Toilet Blog Engine, Version 10

I've been improving this blog, despite not posting about it for 5 years. I've been quite active lately. My last post was about version 8, but now Toilet is on version 10. I'm not sure where to start with this, but let me describe some features that I've added. I've also dropped a few things, but that's for good reasons.

Screenshot of in-browser developer tools, showing requests without a page reload

This blog used to run on Java EE, but that's old. It's now running on Jakarta EE. (It's the same thing, but different people are in charge of it now.) Since Google no longer requires AMP for their page carousel, I see no benefit to doing it anymore, and have dropped that. I took this opportunity to start using timestamps with timezones. Since we've finally made computers good at writing made up things, I've ripped out Spruce, my random sentence generator. Since it's the only part of the codebase that needs Jython, and since Spruce isn't necessary for a blog, I've let it go.

I've improved the blog's backups. There's a meme of servers storing logs and files but never deleting them, and one day the server is full and malfunctioning. I'll admit that my blog was like that, but I have so many gigs of free space that I didn't need to manually clean out old backups for months. I've fixed that. It will keep daily backups for a month, and monthly backups for 2 years, and delete the rest.

That was all version 9. I generally up the major version number when I make breaking changes to the database. Last year, I finally had enough of mysterious messages appearing in SSH's message of the day, particularly ones nagging me to upgrade to Ubuntu Pro (because I had the balls to run Ubuntu 20.04 in 2023). So I cleared it out for Debian 12. That upgraded Postgres to version 15, which supports generated columns. This feature creates derived data (like some parts of the search index) automatically but without a materialized view, so I did that, and released version 10. There were other improvements.

I noticed that the library I was using to hash passwords was not supported by its author, so I changed to one that is. This blog uses a somewhat unique security model that doesn't involve usernames. Instead, you're shown a different administration page depending on the password you enter. I decided that there were too many passwords, and started to cut down on them. While doing that, I realized that the code backing this was awful, so I refactored that into something better.

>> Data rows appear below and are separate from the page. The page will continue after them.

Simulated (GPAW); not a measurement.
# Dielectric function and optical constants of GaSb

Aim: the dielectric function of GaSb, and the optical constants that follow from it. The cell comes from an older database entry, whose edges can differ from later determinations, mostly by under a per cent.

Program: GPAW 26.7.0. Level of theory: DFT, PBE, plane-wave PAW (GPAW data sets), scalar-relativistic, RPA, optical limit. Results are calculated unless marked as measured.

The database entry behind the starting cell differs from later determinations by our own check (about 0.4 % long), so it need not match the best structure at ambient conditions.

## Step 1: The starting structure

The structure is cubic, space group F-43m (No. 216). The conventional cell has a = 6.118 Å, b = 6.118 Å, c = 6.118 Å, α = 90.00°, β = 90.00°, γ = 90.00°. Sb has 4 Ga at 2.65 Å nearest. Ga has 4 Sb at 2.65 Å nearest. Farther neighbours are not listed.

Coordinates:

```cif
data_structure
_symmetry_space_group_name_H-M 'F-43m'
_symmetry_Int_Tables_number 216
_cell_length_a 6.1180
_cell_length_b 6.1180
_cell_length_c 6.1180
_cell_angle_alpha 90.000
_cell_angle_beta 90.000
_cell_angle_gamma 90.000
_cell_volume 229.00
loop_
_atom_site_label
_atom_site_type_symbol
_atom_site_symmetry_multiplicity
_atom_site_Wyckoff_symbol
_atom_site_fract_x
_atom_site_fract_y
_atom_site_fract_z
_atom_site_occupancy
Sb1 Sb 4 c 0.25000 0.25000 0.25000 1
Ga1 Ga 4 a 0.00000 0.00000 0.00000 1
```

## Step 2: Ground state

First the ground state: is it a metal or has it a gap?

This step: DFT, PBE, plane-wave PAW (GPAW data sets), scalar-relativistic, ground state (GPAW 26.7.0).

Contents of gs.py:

While reviewing old libraries, I changed my markdown code to use CommonMark-Java. This is a native Java library that supports lots of extensions, like Github formatted markdown. Now that my blog doesn't have any server-size Javascript, I can drop that interpreter from my Java code.

But what about speed? Let's compress stuff, so there's less data transferred! Brotli is an algorithm that's been around for about 10 years and is optimized for web traffic. I was able to find a Java library for that and use it. Zstd is a very different algorithm that's built to be very fast and multithreaded. I've been using zstd on the drive used for my server's file shares. Browsers recently started implementing it, and there's a Java library, so I did likewise.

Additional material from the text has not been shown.